Las Vegas Sun

April 18, 2024

Sun Editorial:

Road to ruin: Clark County’s plan for expressway needs to dead-end

Imagine if you met with the architect designing your new home and discovered that the plans included lead plumbing pipes, a coal-burning furnace and an embarrassingly outdated motif.

Today, Clark County is offering the transportation version of that experience.

The county is holding an “open house” to introduce local residents to its cheap, dirty, ugly and antiquated proposal for easing congestion on the Strip — a four-lane elevated expressway from McCarran International Airport to a route alongside Las Vegas Boulevard.

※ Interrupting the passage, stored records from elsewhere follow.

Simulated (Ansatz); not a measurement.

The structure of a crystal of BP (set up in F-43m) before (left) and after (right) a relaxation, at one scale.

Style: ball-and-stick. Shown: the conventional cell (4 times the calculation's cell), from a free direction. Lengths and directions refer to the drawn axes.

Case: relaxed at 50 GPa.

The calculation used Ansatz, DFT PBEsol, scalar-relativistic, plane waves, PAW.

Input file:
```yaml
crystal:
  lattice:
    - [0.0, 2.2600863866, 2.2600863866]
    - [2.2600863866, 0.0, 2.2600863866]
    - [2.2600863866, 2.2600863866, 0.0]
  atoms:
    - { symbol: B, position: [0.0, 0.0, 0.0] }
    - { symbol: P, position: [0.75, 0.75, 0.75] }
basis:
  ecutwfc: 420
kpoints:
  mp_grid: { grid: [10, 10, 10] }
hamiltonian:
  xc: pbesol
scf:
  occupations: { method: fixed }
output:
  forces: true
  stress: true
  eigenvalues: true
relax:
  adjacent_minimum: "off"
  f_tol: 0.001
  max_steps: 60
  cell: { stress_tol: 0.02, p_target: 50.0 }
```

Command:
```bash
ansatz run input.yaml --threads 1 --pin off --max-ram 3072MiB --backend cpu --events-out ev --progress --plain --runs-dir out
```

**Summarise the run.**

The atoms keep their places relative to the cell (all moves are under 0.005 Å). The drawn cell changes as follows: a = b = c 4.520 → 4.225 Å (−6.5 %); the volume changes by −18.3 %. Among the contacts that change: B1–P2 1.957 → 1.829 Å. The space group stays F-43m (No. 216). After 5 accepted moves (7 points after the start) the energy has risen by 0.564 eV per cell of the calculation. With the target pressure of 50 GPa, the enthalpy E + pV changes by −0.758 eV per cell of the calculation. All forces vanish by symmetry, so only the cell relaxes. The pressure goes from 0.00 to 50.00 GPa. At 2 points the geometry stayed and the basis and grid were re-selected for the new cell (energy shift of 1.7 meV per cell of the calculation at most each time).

The idea for this $200 million debacle has been lurking around for about 18 months, having surfaced about the same time that discussion of an infinitely better solution — a light-rail system — started to gather serious steam.

Proponents of the elevated expressway say it would be a relatively inexpensive way to make traffic flow more smoothly on and around the Strip, but they’re correct only in terms of the short-term costs.

In the long term, building these roads would be a disaster. Just ask planners in cities across the world who have either torn the things down or are in the process of doing so, a list that includes Boston, Seattle, San Francisco, Portland, Montreal, Seoul, Madrid and more.

They’ll tell you that elevated expressways, a relic from the 1950s and 1960s, cause all kinds of problems. As has been shown in city after city, the roads create swaths of no-man’s-land where no one wants to work or do business. As a result, neighborhoods are cut off from the rest of the community and fall into decay as residents and business owners flee and criminals and vagrants move in.

Crime increases in such neighborhoods have been well-documented, and there’s no reason to believe it wouldn’t happen here. The area immediately to the east of the heart of the Strip is already struggling — it’s home to some of the lowest-income and highest-crime ZIP codes in the Las Vegas Valley — and it would be further cut off by the expressway.

In addition, elevated expressways run counter to modern planning efforts to make cities more friendly to pedestrians and bicyclists, more green and thus more attractive to younger people, who have a greater tendency than older generations not to own cars.

Beyond those problems, which in themselves are reason enough not to build the roads, the plan actually threatens to increase congestion on the Strip, not ease it.

That’s because the way to ease congestion in the tourist corridor is to reduce the number of cars in it, not to create a faster-flowing way for traffic to get to and from it. That’s why it makes sense to explore light rail, bus rapid transit or some other type of modern mass transit system, which would result in fewer McCarran passengers taking taxis, rental cars and ride-share vehicles and clogging up the streets. Through use of park-and-ride lots, such a system would also give resort workers a convenient alternative to taking their cars to and from work.

Elevated expressways, meanwhile, would actually make congestion worse at the route’s choke points — the Strip and McCarran. Speeding up the flow of traffic between those points won’t do any good unless the funnel ends are enlarged or cleared out, and that’s not happening.

So for a variety of reasons, it’s a mistake for Las Vegas to revert to a 70-year-old approach that has been proven time and time again to be detrimental to communities.

What’s especially disappointing is that the county is lurching forward with the expressway proposal at the same time the Regional Transportation Commission is exploring light-rail for the Maryland Parkway corridor and developing a long-range plan to improve transit valleywide, examining light rail, bus rapid transit and modern-technology solutions like autonomous shuttles.

With traffic on the Strip is getting worse all the time, and on its way toward really becoming hellish this fall when the Vegas Golden Knights of the National Hockey League start their season, it’s imperative that planners from all local governments get on board with the RTC.

With so much technology being brought to bear on transportation, the idea of going with something so retrogressive as an elevated expressway is nonsensical.

After today’s open house, it’s time to close the book on the proposal for good.